The China financial crisis is here.  More companies are coming out of the woodwork that are unable to pay debt obligations.

We’ve been reporting for weeks on the Evergrande debt obligations that were falling further and further behind.


Today we can report that the Evergrande situation is spreading.

A company by the name of Jumbo Fortune had a $260 million note coming due on October 3, 2021, that it says was backed by Evergrande.   However, Evergrande apparently didn’t record this liability on its books.  We have no word that this has yet been settled.

Earlier this morning two other companies in the China real estate business were identified in situations just like Evergrande.  CNBC reports on Fantasia Holdings:

Ratings agencies have downgraded Chinese developers Fantasia Holdings and Sinic Holdings over risks from their strained cash flow situations.

Fantasia did not repay the principal amount of $206 million of a bond that matured on Monday, it said in a filing to the Hong Kong exchange…

…The fallout from Fantasia, however, would be smaller compared with Evergrande.

Evergrande is the world’s most indebted property developer with liabilities of $300 billion, while Fantasia has total liabilities of 82.9 billion yuan ($12.8 billion), according to its first-half financial statement.

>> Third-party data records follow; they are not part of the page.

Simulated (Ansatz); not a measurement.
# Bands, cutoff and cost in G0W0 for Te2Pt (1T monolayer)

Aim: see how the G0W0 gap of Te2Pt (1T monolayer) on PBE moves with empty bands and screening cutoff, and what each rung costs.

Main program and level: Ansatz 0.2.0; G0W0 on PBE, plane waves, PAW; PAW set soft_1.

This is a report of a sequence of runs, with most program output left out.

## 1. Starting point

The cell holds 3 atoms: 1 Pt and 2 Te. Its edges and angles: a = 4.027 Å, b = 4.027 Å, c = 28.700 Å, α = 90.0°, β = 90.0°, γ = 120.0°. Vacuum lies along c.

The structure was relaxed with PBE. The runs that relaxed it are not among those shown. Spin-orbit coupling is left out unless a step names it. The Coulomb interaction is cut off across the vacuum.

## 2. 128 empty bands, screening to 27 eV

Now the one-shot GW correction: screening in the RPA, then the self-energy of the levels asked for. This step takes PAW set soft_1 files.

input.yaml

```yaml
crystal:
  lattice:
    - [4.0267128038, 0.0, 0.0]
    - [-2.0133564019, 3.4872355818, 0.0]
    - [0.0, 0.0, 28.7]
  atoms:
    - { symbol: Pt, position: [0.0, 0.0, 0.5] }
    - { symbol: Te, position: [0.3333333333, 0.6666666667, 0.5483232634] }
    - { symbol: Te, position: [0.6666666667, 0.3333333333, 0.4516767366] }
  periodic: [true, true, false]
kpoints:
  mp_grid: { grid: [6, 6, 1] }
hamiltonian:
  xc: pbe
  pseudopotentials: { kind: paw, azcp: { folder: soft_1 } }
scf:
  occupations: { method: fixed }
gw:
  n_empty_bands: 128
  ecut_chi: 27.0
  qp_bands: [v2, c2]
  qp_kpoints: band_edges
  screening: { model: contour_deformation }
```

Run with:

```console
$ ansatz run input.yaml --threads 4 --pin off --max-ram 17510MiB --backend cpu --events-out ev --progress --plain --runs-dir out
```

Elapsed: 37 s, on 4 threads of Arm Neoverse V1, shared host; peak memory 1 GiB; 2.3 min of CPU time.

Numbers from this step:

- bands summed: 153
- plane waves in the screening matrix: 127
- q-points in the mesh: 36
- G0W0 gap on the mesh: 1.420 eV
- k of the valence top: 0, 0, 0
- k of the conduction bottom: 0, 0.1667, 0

Sinic is also facing solvency issues per CNBC:

The ratings agency [S&P] said that the Chinese developer is likely to default on its $246 million offshore dollar-denominated bond due Oct. 18. Sinic‘s local subsidiaries have already failed to make $38.7 million in interest payments on two onshore yuan-denominated bonds that were due Sept. 18, S&P said.

Sinic has total liabilities of $14.2 billion, its first-half financial statement showed. Shares of the Chinese real estate developer have been halted since Sept. 20.

The total debt of the companies above amounts to more than $400 billion or nearly half a trillion USD and this is just the beginning.